Ryan P. Rodgers

Florida State University United States

Biography:

Ryan P. Rodgers received a B.S. in chemistry from the University of Florida in 1995, and Ph.D. in Analytical Chemistry under Dr. Alan G. Marshall from Florida State University in 1999. Following a postdoctoral appointment in aerosol mass spectrometry at Oak Ridge National Laboratory under the direction of Dr. J. Michael Ramsey, he joined the Ion Cyclotron Resonance Program at the National High Magnetic Field Laboratory (NHMFL) as an Assistant Scholar-Scientist and a courtesy faculty member of the Department of Chemistry and Biochemistry at Florida State University. He currently directs environmental, petrochemical and forensic applications of FT-ICR mass spectrometry at the NHMFL as a Research Faculty III, is the Director of the Future Fuels Institute, an FSU Distinguished University Scholar and Associate Editor of Energy and Fuels, an ACS Journal.

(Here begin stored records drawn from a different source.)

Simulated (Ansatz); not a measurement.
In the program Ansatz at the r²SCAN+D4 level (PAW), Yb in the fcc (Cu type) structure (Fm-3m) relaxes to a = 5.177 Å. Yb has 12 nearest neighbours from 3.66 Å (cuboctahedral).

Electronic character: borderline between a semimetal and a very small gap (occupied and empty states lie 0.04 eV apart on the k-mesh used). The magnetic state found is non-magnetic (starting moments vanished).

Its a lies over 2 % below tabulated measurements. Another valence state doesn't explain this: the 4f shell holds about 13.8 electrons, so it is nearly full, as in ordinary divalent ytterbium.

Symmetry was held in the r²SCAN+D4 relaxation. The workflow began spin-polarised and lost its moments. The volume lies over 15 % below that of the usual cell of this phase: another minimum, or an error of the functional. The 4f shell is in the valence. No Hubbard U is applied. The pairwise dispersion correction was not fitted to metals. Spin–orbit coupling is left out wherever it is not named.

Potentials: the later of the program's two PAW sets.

Short description about presentation:

Over the past 20 years, advances in modern ultra-high resolution mass spectrometry have forever changed the expectations of petroleum analyses. Facilitated by advances in ionization methods (that enable molecular-level analysis irrespective of initial or final boiling point), ultra-high resolution Fourier Transform Ion Cyclotron Resonance mass spectrometry (FT-ICR MS) routinely resolves and identifies tens-of-thousands of species (at the level of elemental composition assignment) in individual petroleum samples, by accurate mass measurement alone. As a result, high field FT-ICR MS has been used to revisit, and ultimately support a decades old theory of the composition of petroleum (the Boduszynski Continuum) and expose the compositional constraints (in class, type, and carbon number) imposed by boiling point. Such compositional information facilitates the accurate boiling point prediction of individual elemental compositions based on mass measurement alone, and is now poised to push forward to the molecular-level modeling of heavy ends (Petroleomics). The structural continuum is completed through the infrared multi-photon dissociation of mass isolated segments, and reveals both island (single aromatic core) and archipelago (multi-aromatic core) molecules. Thus, the current results strongly suggest that the decades-old Boduszynski model, which was largely ignored, is in fact correct, and the Yen-Mullins structural model, which is now largely accepted, is in fact, incorrect. The methods and techniques highlighted in the petroleum applications above are shown to have similar, impactful applications in environmental science, specifically in the detailed compositional analysis / understanding of weathering processes encountered after oil spills. This research was made possible in part by a grant from The Gulf of Mexico Research Initiative, by NSF Division of Materials Research through DMR-11-57490, State of Florida, Florida State University, and the Future Fuels Institute.